How Kurmi Manages Complex Collaboration Environments for Financial Firms 

UC Today: Can you talk through the types of financial institutions that you’re working with at the moment? 

GARRIC: Kurmi Software automates the management of unified communication and contact centre systems. The suite simplifies the increasing complexity IT teams face due to digital transformation, hybrid work and the move to the cloud. We tame this complexity by automating the provisioning and management of enterprise communications.  

The Kurmi provisioning solution can address any type of financial institution, from private banks doing asset management to very large banks and even insurance companies of any type and any size. 

Our platform can handle many thousands of users, up to 1 million even. We service some very large accounts. 

UC Today: What elements of the Kurmi portfolio are particularly useful for financial institutions? GARRIC: We have several very large banks as customers. For many large organisations, it makes a lot of sense to automate the recurring tasks that take time, are tedious, and keep IT administrators too busy to tackle higher-level tasks. 

These types of organisations also need a high level of quality, security and compliance in managing their UC services. They can’t afford human errors, which usually lead to a lot of dissatisfaction from the end-users and often management escalations. 

Bankers and insurance agents really need to have their phone and videoconference systems well provisioned and configured and have all the relevant services up and running whenever—and wherever– they’re needed. 

Kurmi helps them manage all of this, even in hybrid work models.

UC Today: Can you give us some examples of the companies that use Kurmi’s platform? 

GARRIC: I have three examples. 

The first is a large UK bank that has to manage many different technology vendors in their environment, and Kurmi is key for them in this respect because Kurmi is natively multi-vendor. They have deployed both Cisco and Microsoft in this to their users, plus call recording and ServiceNow – so their ecosystem is broad and quite complex. Kurmi can integrate and manage all of this complexity. 

Another example is an insurance company we work with in Europe. They needed to move from Skype for Business to Microsoft Teams. Kurmi helped migrate them from one vendor to another, from on-prem to cloud in this case, and then was adopted for the daily management of the new technology. 

The last example is a large bank in North America that had to manage Cisco, and then their management decided to implement Microsoft Teams. They had to quickly adapt, and they are now using Kurmi for Teams as well. Kurmi can be seen in this case as a sustainable investment because they know we can accommodate their strategic moves. It’s future-proof.  

UC Today: How can you help businesses that are using more than one collaboration platform? 
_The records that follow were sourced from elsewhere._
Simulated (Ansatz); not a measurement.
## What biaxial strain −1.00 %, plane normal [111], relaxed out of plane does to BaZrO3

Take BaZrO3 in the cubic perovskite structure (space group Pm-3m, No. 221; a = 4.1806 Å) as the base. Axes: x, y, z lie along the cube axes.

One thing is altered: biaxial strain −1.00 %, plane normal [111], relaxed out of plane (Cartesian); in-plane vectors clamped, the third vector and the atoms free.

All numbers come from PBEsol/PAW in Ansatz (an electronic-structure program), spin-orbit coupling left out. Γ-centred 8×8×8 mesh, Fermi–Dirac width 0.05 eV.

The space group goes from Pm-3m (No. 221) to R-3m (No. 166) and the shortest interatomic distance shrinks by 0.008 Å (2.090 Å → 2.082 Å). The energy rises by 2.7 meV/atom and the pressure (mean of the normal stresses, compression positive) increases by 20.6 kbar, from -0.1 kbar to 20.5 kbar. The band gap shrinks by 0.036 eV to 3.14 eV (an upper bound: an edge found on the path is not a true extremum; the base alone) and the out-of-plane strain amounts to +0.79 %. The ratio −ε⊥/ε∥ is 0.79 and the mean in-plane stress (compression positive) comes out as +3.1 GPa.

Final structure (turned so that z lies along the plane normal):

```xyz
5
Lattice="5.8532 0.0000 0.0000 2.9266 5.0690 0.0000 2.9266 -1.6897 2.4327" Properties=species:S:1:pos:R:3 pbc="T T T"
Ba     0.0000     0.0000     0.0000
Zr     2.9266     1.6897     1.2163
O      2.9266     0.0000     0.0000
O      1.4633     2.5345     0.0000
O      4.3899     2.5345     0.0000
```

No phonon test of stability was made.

GARRIC: This type of heterogeneous environment can be the result of a management decision to move to a new technology vendor, but it can also be the result of mergers and acquisitions, which are frequent in the financial sector. 

Kurmi can really be used as a single pane of glass for managing multiple communication platforms such as Cisco, Microsoft and Avaya. We have an intuitive and ergonomic interface so that administrators don’t have to be experts in each vendor’s technology to manage users or use our solution. 

Sometimes, if the IT managers are experts in one technology and another player comes in, they may be apprehensive about the management of it. That’s not the case when they already use Kurmi, because they know they don’t need to be an expert in the new technology. It’s reassuring for them. 

I would say the last advantage of having Kurmi is that it brings a lot of savings to our customers, having only one solution managing several communication platforms. It also brings a high level of quality of service to the management of the digital workplace.